As I guy who was at the Rifleman Challenge, where this vid was shot, and a guy who just went through the Citizen Close Combat course, I can give you my opinion of this subject. In the vid, we were just given an intro to room clearing techniques, on the 3d day of training. We were pretty smoked and did some things incorrectly. These were subsequently corrected. When I got to C3 class, I again saw what we did wrong, and spent a couple of days learning how to do it correctly. To answer the criticism, the corners are (usually) cleared before entry, using this technique. It is just unfortunate that the vid picked up our mistake. I'm sure you can cherry-pick anything you like and find mistakes in it. That does not invalidate the training program, as far as I'm concerned.
Let me explain where this came from. The instructor deployed to Iraq, using all the techniques he had been taught by "DOD". The vaunted COI so loved by .gov types. Well, he found out that a lot of it was bullshit. In fact, a lot of guys got killed before they figured that out. Here's an example. The team is stacked and ready to enter a room. Uh rah, let's jump on in there and kick some ass. They flood the room, and try to go for domination. In the meantime, the oppo has cut a little mouse hole to the adjoining room, and have a guy with an AK sitting in there. As soon as the guys flood the room, he opens up, through the opening, and just massacres the entry team. They try to return fire, but the aperture is so small they can't get any hits.

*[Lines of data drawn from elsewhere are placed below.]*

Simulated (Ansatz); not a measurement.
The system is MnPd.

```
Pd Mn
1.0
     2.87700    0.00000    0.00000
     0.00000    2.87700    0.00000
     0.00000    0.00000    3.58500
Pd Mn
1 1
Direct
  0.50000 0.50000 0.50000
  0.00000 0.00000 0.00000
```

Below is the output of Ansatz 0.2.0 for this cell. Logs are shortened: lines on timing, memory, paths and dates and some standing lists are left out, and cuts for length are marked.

What this led to was using a double "pie" technique, from the doorway, which allows you to scan (and service targets) on about 85% of the room. This way, you're not committed before clearing a good portion of the room. If you did hit a prepared position like this example, you could more easily pull back out of the way. Then before entry, you both "pop" and clear the last 15% of the corners you couldn't see. Again, you're not in the room yet. You "roll" in, check for targets, then enter. Once you enter, you run the walls, to your domination point.
Again, when done correctly, this is a very viable technique, in my opinion.
So if you want to blame someone, blame the dumb-ass students who didn't do the entry correctly. The COI is GTG, in my opinion.